House Approves Strict Limits on Local Use of Eminent Domain for Economic Development
By Larry Jones
November 21, 2005
By a huge majority, the House approved H.R. 4128, the Property Rights Protection Act on November 3 by a vote of 376 – 38. Under the bill, state and local governments that receive federal economic development assistance would be prohibited from using eminent domain to take private property for purposes of promoting economic development. If a city or state violates this prohibition, it will be ineligible for federal economic development funds for two years. However, eligibility could be restored by returning any real property taken for economic development, and by replacing or repairing any property damaged as a result of the violation.
Both houses of Congress moved quickly to pass legislation in response to widespread public opposition to the Supreme Court’s decision in Kelo v. City of New London, in which the Court affirmed the city’s use of eminent domain in taking private property for economic development. At issue was whether economic development, which creates jobs for local residents as well as increases tax revenues for the city, can be deemed a “public use” as required under the Fifth Amendment Takings Clause. The Supreme Court in a 5 – 4 decision last June ruled that economic development serves a public use and therefore the city was justified in using eminent domain.

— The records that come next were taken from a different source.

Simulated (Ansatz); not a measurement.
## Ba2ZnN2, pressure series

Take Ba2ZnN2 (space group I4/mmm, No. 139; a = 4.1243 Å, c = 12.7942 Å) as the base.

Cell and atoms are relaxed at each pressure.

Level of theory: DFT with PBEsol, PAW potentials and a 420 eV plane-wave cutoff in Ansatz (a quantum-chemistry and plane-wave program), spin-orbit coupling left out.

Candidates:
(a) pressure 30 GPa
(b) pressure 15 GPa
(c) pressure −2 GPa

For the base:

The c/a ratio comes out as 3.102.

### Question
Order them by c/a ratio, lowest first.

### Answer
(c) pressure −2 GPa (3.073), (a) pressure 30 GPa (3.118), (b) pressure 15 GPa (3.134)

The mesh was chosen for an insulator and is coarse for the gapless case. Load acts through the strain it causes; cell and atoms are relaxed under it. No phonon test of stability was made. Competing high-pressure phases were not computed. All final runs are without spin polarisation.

Reacting to a huge public outcry, most members of Congress disagreed with the Court’s decision. As a result congressional leaders from both major parties agreed to move expeditiously to pass legislation restricting state ad local use of eminent domain. The Senate on October 20 passed H.R. 3058, the 2006 Appropriations bill for Transportation, Treasury and Housing and Urban Development. This legislation includes language prohibiting state and local use of federal funds for economic development that primarily benefits private entities. The Senate bill also calls for a study on the nationwide use of eminent domain within 12 months. While the Senate bill leaves the door open for state and local use of eminent domain for economic development projects as long as they do not “primarily benefit private entities,” the House approved a much more restrictive bill.
The House measure would prohibit state and local use of eminent domain to take private property for economic development if they receive any federal economic development funds. Unlike the Senate bill which prohibits the use of federal funds to support state or local economic development that primarily benefits private entities, the House bill prohibits state and local use of eminent domain for economic development if any federal economic assistance is received, regardless of whether it is used in connection with an economic development project. Assuming that most state and local governments receive some form of economic development assistance, under the House bill they would be prohibited form using eminent domain to take property for economic development.
During floor action on the H. R. 4128, an amendment offered by Representatives Gary Miller (CA) and Eddie Bernice Johnson (TX), which would allow the use of eminent domain for redevelopment of brownfields sites, was approved. Another amendment offered by Representative Michael Turner (OH) on behalf of state and local governments that would have made an exception for state and local governments to use eminent domain to take private property that presents a threat to public health and safety (such as dilapidation, obsolescence, overcrowding and brownfields) was defeated by a vote of 56 – 357.
Representative Jerrold Nadler (NY) also introduced an amendment that would have eliminated the two year penalty in the bill but allowed property owners to seek injunctive relief. It too was defeated by a vote of 63 – 355. Representative Mel Watt (NC) argued that eminent domain and economic development are areas best addressed at the local and state levels, and offered an amendment to change the bill to a measure simply expressing a “sense of Congress” declaring disapproval of the Kelo decision. His amendment was also defeated by a vote of 44 – 371.
Representative Robert Scott (VA) also expressed concerns about the bill, pointing out how it poorly defines economic development as private, for profit projects or those intended to increase tax revenue, the tax base or jobs. He explained that under the House version of the bill if eminent domain is used to take property to build a stadium financed by taxpayers and owned by a city, but leased to a privately owned baseball team, it would be legitimate, but if it is built and owned by private investors it would be in violation of the bill. “Congressional attempts to define when eminent domain is reasonable and when it is not will cause more problems than they are intended to solve,” he said.
Although there is strong support for enacting legislation in response to the Supreme Court’s Kelo decision, it is unclear at this time if the House and Senate will be able to work out a compromise between the different versions of the bill before Congress adjourns for the year.